Like Briana (which, by the way, is pronounced bri-ANN-a, a portmanteau of “Brichford” and “Indiana”), Dvorak is a Midwest-to-Bay Area transplant herself: The Wisconsin native ran the small-batch cheese boutique Mission Cheese on Valencia Street from 2011 until 2020. Actually, there’s a lot of cheese trade between the Midwest and Bay Area, which make up two of the three major American dairy production regions. (The third is Vermont.)

The late Matthew Brichford of Jacobs & Brichford Farmstead Cheese.

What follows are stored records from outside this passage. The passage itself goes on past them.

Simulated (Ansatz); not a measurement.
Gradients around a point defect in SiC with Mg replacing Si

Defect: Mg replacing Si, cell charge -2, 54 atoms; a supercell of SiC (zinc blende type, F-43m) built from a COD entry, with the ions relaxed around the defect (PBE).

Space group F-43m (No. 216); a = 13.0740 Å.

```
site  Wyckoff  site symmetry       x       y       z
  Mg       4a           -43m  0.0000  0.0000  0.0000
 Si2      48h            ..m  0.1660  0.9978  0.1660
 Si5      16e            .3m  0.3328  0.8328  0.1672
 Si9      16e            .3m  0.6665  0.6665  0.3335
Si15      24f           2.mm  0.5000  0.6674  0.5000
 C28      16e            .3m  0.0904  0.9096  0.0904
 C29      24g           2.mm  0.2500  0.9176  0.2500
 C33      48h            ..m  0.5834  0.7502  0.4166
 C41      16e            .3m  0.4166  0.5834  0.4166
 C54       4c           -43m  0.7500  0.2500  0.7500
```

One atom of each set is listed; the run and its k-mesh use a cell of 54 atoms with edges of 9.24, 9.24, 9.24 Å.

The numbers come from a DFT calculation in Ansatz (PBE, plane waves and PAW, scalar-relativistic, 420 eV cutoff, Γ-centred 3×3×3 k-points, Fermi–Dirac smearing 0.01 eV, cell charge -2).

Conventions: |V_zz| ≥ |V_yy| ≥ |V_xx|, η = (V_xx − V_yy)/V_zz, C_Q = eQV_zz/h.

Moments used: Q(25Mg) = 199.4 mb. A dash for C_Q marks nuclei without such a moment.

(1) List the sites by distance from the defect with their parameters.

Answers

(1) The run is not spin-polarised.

When she began her role at Gourmet Imports, Dvorak saw something special in J&B’s cheeses, which are all made with raw milk from grass-fed cows, and made sure they got their chance to shine at local shops. Earlier this year, when Luciana Villanueva, the head cheese coordinator at Gus’s markets, needed a unique new product for Gus’s monthly promotional program for artisanal cheeses, Dvorak had just the thing.

“Cheeses are like people. You get to know them over time,” said Villanueva. “With Briana, the first introduction you get is her texture, this luscious, fudgy, delightful mouthfeel. Then, you get this grassy, stinky funkiness. Finally, you get that light, salty finish.”

Dvorak describes Briana as “grassy” as well—actually, she describes it, with her cheesemonger’s palette, as a “stone fruit shrub, fermented ripe fruits, cured ham, and grass. Like a buttered ham sandwich on a spring day in Golden Gate Park, sipping a kombucha.”

With J&B’s fully grass-fed herd (most dairy cows eat manufactured feed), it’s no wonder the terroir is so prominent. In fact, the ecological quality is so strong that Briana made my mouth, unused to Midwest histamines, go a little numb. It was surprising but kind of pleasant, certainly memorable, and ultimately unlike any cheese-tasting experience I’d ever had. Unsurprisingly, Briana has been racking up awards for her strange and wonderful qualities for a decade, most recently winning Best in Class among other washed rind ripened hard cheeses at the 2023 US Championship Cheese Contest.

That’s what makes the shuttering of J&B such a loss: Dvorak says grass-fed cheese is rare, and raw milk products are tricky to produce and sell in the US, since they’re made with unpasteurized milk and are illegal to sell if they haven’t aged for at least 60 days.

Luciana Villanueva, head cheese coordinator at Gus’s markets, looks over a California Cheese Trail map.

Both Dvorak and Villanueva estimate there’s only about a month’s supply of Briana left in the world—75 wheels scattered across America, including at all five Gus’s locations and the Cheese Board Collective in Berkeley. After they’re sold, she’ll be gone forever.

But there are silver linings, both for us here in the Bay and for Jacobs and her family.

For us: Another wild, transformative, raw milk cheese from J&B called Everton has a slightly longer shelf life, so local shops will be stocking it, by Dvorak’s estimate, for the next three to four months. Everton is a robust, alpine-style cheese with an uncanny essence of a brisk Swiss mountain top, and it’s a favorite of casual customers as well as professional cheesemongers: Just weeks after Brichford passed, Everton and the longer-aged Everton Premium Reserve won gold at the 2023-24 World Cheese Awards, an annual competition hosted by London-based food and drink accreditation organization Guild of Fine Food.

While you won’t get the same wild essence, if you really want a Briana dupe, Villanueva says to try Cowgirl Creamery’s Wagon Wheel or Nicasio Valley’s San Geronimo.

And the silver lining for Jacobs? Despite selling the dairy herd, she and her family are staying on the family ranch and pivoting to a beef operation, where they’ll continue Brichford’s legacy of keeping all their cows grass-fed.

“His cheese was so good, but Matthew didn’t call himself a cheesemaker. He always said he was a ‘grass farmer who made cheese,’” said Jacobs. “This way, even though we’re not doing cheese, we’re staying true to his vision.”